When you’re trying to have intimate moments with your partner, the last thing that you’re probably thinking of is what happens after sex. Still, the moments after intercourse are vital to your relationship, believe it or not. Sexual aftercare is the practice of caring for your partner(s) immediately after sex. The practice can involve cuddling, hugging, talking, or showering with your partner as long as the intention is for you both to feel cared for, nurtured, and supported after engaging in sexual intimacy. Although some couples are concerned about the lack of sexual intimacy in the bedroom, aftercare is just as important because it centers relationship satisfaction as well. Aftercare can help enhance feelings of security after sex, as its activities can help our partners feel closer to us, connected, not used, and respected.
Originally, the term ‘sexual aftercare’ was introduced and coined by the BDSM community as a practice to make sure everyone was taken care of after sexual encounters. Although sexual aftercare was originally used to describe the care and attention given to partners after BDSM play or kinky sex, it is now a common concept and practice amongst non-kink communities, including monogamous and polyamorous couples.
When having sex, endorphins and feel-good hormones, including oxyticn can be released, the unleashing pleasure centers in the brain. However, aftercare can help regulate your feelings, and your body responds as those chemicals slow down. According to a recent study, people can be more prone to depression after sex, so being attuned to your partner’s emotional needs can help them with their mental health and strengthen your bond. It’s important to remember that intimacy, connection, and closeness do not have to end after an orgasm.

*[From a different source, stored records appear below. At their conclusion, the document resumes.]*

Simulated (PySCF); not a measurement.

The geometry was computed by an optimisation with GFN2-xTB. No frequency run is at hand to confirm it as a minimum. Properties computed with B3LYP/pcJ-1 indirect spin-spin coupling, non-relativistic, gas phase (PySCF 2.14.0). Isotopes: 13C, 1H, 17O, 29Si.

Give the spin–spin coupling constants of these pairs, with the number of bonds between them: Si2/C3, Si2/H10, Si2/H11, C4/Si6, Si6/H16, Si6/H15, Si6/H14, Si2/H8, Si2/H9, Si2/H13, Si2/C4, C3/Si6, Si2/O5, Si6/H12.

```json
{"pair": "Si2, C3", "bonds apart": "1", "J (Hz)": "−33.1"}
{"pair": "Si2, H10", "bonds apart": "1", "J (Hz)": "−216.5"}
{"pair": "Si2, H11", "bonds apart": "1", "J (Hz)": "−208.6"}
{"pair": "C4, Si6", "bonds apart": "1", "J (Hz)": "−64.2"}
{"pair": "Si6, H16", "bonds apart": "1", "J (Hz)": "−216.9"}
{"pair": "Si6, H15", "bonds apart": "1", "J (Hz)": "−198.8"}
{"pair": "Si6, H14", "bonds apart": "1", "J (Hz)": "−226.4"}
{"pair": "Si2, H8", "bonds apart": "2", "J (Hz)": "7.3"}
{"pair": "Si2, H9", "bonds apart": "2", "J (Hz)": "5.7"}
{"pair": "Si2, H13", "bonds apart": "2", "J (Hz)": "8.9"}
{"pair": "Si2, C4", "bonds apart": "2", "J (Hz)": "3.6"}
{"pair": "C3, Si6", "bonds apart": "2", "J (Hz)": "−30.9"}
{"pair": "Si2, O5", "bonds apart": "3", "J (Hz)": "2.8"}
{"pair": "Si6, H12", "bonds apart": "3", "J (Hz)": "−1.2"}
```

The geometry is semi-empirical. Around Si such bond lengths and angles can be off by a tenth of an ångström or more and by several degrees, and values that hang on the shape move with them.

According to VeryWellMind, sexual aftercare consists of the following but isn’t limited to:
- Talking, whether it’s about the sex you just had and how you feel or other topics
- Cuddling
- Reading together
- Watching tv
- Showering together
- Eating snacks
- Taking a nap
- Rubbing on each other
- Listening to music together
- Stroking each other’s hair
The best aspect of sexual aftercare is that it’s low maintenance and straightforward. It can be fluid and can change over time, even with the same partner(s). But a core principle of sexual aftercare is communication. Consistent communication with your partner about how each of you wants to engage to get the most out of the practice is always key, and it is integral to understand your partner and their changing needs.
Remember, there’s no right or wrong way to practice aftercare. If you and your partner(s) feel cared for, you’re doing it correctly and preserving both of your emotional well-being in the process.